While doing some background reading for this issue I came across a review in International Times (IT) of a concert Julie took part in on 27 February 1970 at The Roundhouse, London. This was organised by Peter Swales (of Sahara publishing/records) and he billed it as The New Day concert. The review itself was gloriously over the top, and fired by the optimism the new decade brought with it. If I had a time machine this very definitely would be one event I'd want to go back and visit.
From what I can piece together Jess Roden's Bronco opened proceedings, and were followed by Peter Swales' proteges Gypsy, who he managed to get signed to United Artists. Gypsy released a couple of great LPs at the start of the '70s and almost had a bit of a hit on their hands with Changes Coming.
Gary Farr and Kevin Westlake were up next to do a set. They'd been writing, recording and hanging out together for a while, and some of Gary's recordings with support from Mighty Baby at the time still sound simply magical. Gary's LP Take Something With You was produced immaculately by Reggie King, and features some real classics like Don't Know Why You Bother Child.
Reggie himself was up next, and by rights should have been backed by his colleagues in Mighty Baby but something went awry at the last moment, and he was instead supported by the guys from B.B. Blunder or the Blossom Toes if you like. This seems just about typical of Reggie's luck. I like to assume this is the show that the photo of Reggie with the B.B. Blunder guys. Reggie played and hung out with Brian Godding, Brian Belshaw etc. quite a bit at this time, and they released a single together of Little Boy and 10,000 Miles.

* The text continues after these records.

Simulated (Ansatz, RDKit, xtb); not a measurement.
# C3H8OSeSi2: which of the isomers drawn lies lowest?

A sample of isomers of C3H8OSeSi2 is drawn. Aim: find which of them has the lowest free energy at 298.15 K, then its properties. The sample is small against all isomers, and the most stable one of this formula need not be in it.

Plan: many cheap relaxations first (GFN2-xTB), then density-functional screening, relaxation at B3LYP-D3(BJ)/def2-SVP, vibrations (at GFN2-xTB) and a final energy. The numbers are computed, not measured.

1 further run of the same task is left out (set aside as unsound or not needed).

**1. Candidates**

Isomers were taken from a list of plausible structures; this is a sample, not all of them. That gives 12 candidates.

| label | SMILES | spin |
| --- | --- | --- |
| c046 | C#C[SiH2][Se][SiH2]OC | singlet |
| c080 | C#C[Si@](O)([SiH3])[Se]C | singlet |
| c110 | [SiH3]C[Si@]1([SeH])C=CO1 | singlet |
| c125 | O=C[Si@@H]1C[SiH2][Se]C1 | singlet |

Julie Driscoll was the headline act on the night, and her set sounds astonishing. Some of it was just Julie solo, some of it was just with Brian Godding on guitar, and the rest with the full B.B. Blunder line-up. The climax of the concert seems to have been Julie leading an emotional rendition of the Blunder song that gave the concert its name and tone. This was from the Worker's Playtime LP which featured Julie quite strongly, particularly on the glorious Seed.